BOSCH, Hieronymus
(b. ca. 1450, 's-Hertogenbosch, d. 1516, 's-Hertogenbosch)

Triptych of Garden of Earthly Delights (detail)

c. 1500
Oil on panel
Museo del Prado, Madrid

The picture shows a detail of the right wing.

The focal point of Hell is the so-called Tree-Man, whose egg-shaped torso rests on a pair of rotting tree trunks that end in boats for shoes. His hind quarters have fallen away, revealing a hellish tavern scene within, while his head supports a large disc on which devils and their victims promenade around a large bagpipe. The face looks over one shoulder to regard, half wistfully, the dissolution of his own body. The meaning of this enigmatic, even tragic figure has yet to be explained satisfactorily, but Bosch never created another image that more successfully evoked the shifting, insubstantial quality of a dream.

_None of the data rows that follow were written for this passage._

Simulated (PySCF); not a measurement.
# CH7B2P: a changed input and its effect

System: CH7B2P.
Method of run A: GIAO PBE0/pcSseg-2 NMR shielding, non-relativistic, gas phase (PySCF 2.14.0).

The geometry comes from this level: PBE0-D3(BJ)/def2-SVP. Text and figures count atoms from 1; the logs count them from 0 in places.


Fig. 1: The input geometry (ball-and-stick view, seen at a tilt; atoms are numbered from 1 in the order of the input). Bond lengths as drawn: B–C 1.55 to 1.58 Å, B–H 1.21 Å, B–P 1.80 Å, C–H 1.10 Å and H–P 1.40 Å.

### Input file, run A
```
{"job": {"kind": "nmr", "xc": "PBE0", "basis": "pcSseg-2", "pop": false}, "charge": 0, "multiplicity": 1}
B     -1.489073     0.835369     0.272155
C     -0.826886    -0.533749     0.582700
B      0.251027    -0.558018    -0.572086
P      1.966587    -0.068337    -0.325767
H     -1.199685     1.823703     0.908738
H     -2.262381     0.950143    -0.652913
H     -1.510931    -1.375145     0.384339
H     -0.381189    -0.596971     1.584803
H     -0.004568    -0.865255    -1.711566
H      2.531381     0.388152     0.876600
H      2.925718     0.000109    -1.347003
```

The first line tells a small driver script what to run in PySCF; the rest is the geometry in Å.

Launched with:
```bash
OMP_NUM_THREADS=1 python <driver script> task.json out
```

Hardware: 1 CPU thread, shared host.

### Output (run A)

Behind, a huge pair of ears advances like some infernal army tank, immolating its victims by means of a great knife. The letter M engraved on the knife, which also appears on other knives in Bosch's paintings, has been thought to represent the hallmark of some cutler whom the artist particularly disliked, but it more likely refers to 'Mundus' (World), or possibly Antichrist, whose name, according to some medieval prophecies, would begin with this letter.

The knight brought down by a pack of hounds to the right of the Tree-Man is most likely guilty of the sin of Anger, and perhaps also of Sacrilege, for he clutches a chalice in one mailed fist.